I'm currently taking the fast.ai online course practical deep learning for coders (to be released publicly in July 2020). As part of the studies I want to explore the fastai2 deep learning library. I will do so by testing various NLP methods.

Over the next few posts I'll got through the entire process of finding and processing data, training various models and also interpret the results. I'll try to highlight the various things I've been struggling with or confused about. I think writing short blog posts such as these are a great way of learning new material.

The NOREC dataset

I wanted to find a dataset in my native Norwegian to analyze. NLP for languages other than English is often challenging, even though many new techniques are addressing this. After a bit of searching I found the Norec dataset. It contains Norwegian language reviews of various films, music etc. The dataset even comes with a paper that explains the setup of the data! This seems like a great case study, and is similar to the IMDB movie review sentiment analyses, which is one of the built in datasets of the fastai2 library.

The repo includes a utility library and a download.sh script. This is what you normally would want to use to ease the process of actually getting the data, but in this case I would like to do things manually. We'll be using the fastai2 library (which upon release will be renamed to fastai).

Note that import * is usually not encouraged, but the fastai2 library has defined it's __all__ variables properly, so this won't be a problem. See this file for the various imports that is part of the library.

from fastai2.text.all import *

I'm using fastai2 '0.0.17' and fastcore '0.1.17'. To check the version you can uncomment the following lines:

#collapse
# import fastai2, fastcore
# fastai2.__version__, fastcore.__version__

First we'll download and extract the data from the url given in the download.sh file in the github-repo to a dest with archive_name. Note the !command syntax which runs the corresponding wget shell command. The wget command only has to be run once.

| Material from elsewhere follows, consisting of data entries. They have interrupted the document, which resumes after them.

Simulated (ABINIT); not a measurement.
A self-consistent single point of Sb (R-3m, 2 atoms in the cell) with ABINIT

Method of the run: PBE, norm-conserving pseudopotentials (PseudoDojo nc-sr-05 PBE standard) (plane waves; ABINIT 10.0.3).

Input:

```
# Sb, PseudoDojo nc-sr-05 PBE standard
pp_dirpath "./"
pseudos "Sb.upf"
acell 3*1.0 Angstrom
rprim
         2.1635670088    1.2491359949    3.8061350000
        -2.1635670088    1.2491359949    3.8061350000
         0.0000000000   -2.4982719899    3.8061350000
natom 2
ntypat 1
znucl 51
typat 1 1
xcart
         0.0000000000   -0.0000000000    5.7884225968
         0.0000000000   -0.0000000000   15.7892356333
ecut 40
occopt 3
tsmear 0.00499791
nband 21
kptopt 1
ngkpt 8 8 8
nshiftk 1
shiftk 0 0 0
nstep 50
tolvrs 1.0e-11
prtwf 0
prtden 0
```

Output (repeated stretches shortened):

url = f'http://folk.uio.no/eivinabe/norec-1.0.1.tar.gz'
data_path = Path('~/.fastai')
dest = data_path/'archive'
archive_name = 'norec.tar.gz'
!wget {url} -O {dest/archive_name} -q

Then we'll extract the archive with the tarfile library (imported via the fastai2 import at the beginning of the notebook). We'll extract from the archive location to data. Finally we set a new path that points to this location.

tarfile.open(dest/archive_name).extractall(data_path/'data')
path = data_path/'data/norec'
Path.BASE_PATH=path # this avoids printing the entire file-path when we list files in a directory
path.ls()

(#4) [Path('metadata.json'),Path('conllu.tar.gz'),Path('html.tar.gz'),Path('README.txt')]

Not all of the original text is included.